Pinterest Redesign

Refining profile boards and visual search

Cherin Yoo
4 min readNov 29, 2018

Role: UX/UI, Mobile
Project: KPCB Redesign Challenge
Timeframe: January 2018

Kleiner Perkins Fellows Programs (KPCB) prompts their design applicants with a redesign challenge every year. I settled on one of their portfolio companies and my more frequented mobile apps, Pinterest.

Redesign a feature of a KPCB company product.

Known as the world’s catagloue of ideas, Pinterest has become the place to discover, inspire, and share. With over 175 million active users and more than 50 billion circulating “pins,” Pinterest has become a visual search phenomenon that connects the creators to explorers, the professionals to
DIY-ers.

​I decided to look at features directly concerned with how others and users themselves view or interact with their respective profiles.

Design Process

Gauging the current experience.

Before delineating which feature(s) to redesign, I deconstructed the user flow to see what key components existed. Walking through this as a user myself allowed me to see what inefficiencies and ambiguities were present.

Information Architecture​

Takeaways​
To confirm my findings, I interviewed 10 other avid users, looking for realigning pain points. ​I concluded my research with three main takeaways and narrowed my visual and experiential redesign to Saved Pins and Visual Search.

Product Critique

Below, I’ve provided a description and breakdown of saved pins and visual search. Because Pinterest is all about using striking imagery I also opted on revamping the visual interface of the profile page.

Current Profile Page

  • Consists of name, biography, followers, and following
  • Showcases your created boards, saved pins, and tried pins
Profile Page

Current Saved Pins

  • Wide screen view of saved pin from select board
  • Options to visit pin source, comment, add photo or note
  • Scrolling further shows related pins
Saved Pin

Current Visual Search

  • Used to visual screen capture a specific part of selected pin
  • Brings up related tags and pins tied to the cropped portion of pin
  • Can add or remove tags to refine search for similar pins
Visual Search

Redesign Prototypes

Once I pieced together the user difficulties and their causes, I brainstormed solutions to ease the use of the app and thought of what their design counterparts would look like.

Redesigned Profile Page

1. Display three of the most frequented buttons up top (add pin, search pin, settings)

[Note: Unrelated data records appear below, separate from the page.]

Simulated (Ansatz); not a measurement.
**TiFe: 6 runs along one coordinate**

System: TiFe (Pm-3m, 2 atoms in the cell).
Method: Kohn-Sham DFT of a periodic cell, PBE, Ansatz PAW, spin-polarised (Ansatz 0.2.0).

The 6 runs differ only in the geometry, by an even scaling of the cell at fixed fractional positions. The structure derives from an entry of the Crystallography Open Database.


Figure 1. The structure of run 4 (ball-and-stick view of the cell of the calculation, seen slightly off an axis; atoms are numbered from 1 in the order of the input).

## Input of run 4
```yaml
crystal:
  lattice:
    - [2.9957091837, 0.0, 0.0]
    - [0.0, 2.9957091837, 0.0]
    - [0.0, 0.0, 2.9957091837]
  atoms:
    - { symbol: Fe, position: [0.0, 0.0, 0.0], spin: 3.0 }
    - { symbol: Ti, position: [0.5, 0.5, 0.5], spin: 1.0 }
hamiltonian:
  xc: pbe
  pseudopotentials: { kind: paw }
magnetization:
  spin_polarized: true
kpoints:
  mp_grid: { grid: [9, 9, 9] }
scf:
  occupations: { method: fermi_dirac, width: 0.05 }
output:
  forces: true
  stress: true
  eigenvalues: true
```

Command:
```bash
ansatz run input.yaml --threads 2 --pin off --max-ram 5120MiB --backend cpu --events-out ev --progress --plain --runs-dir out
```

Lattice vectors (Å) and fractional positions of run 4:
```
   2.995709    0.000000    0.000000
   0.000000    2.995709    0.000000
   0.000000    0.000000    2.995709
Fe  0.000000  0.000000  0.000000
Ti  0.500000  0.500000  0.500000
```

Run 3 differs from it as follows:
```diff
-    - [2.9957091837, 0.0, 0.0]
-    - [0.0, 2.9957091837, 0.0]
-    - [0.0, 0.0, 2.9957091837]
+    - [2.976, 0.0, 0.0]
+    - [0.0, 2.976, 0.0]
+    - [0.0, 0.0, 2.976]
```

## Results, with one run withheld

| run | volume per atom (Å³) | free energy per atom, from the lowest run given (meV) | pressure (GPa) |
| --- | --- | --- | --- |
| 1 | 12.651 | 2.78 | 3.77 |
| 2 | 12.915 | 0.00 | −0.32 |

2. Reorganize profile information to remove unnecessary white space and separate user information from pins

3. Center align dividers for boards, pins, and tried, and highlight in red to emphasize the user location

4. Make editing options for board more accessible and apparent through visible ellipses

5. Redesign visual flow of board titles for ease of reading and style board layout to be consistent with overall theme

Redesigned Saved Pins

1. Frequented pin actions displayed across the top

2. “Save” changed to “Saved”: tap to expand for more options

3. Slider incorporated to show continuity between saved pins and increase movability between saved pins

4. “Visit” and “Add photo or note” compacted into one bar. Changed to “Tried it,” instead. Click to see photos and notes on this pin and also post your own reviews: truncates time taken to access related pins

5. Include an Add comment to leave own comments and see others’

Redesigned Visual Search

1. Have icon that suggests return to revert back to original saved pin

2. Include a cropping icon that finalizes action and then brings up related tags

3. Include redo button to recover deleted filter tags or to restart search

4. Ensure crop borders encompass totality of pin and spans across whole photo​​

5. Redesign tags so there is refined clarity when narrowing search, simple color toggles to show if tags are applied or not

Final Product

Reflection

Going deeper than visual design.

Overall, I learned in what ways my user research can help me properly form and justify my design decisions. If I could do the redesign again, I think I would focus more on the usability of one specific feature as opposed to getting caught up in the visuals and surface level changes in multiple features.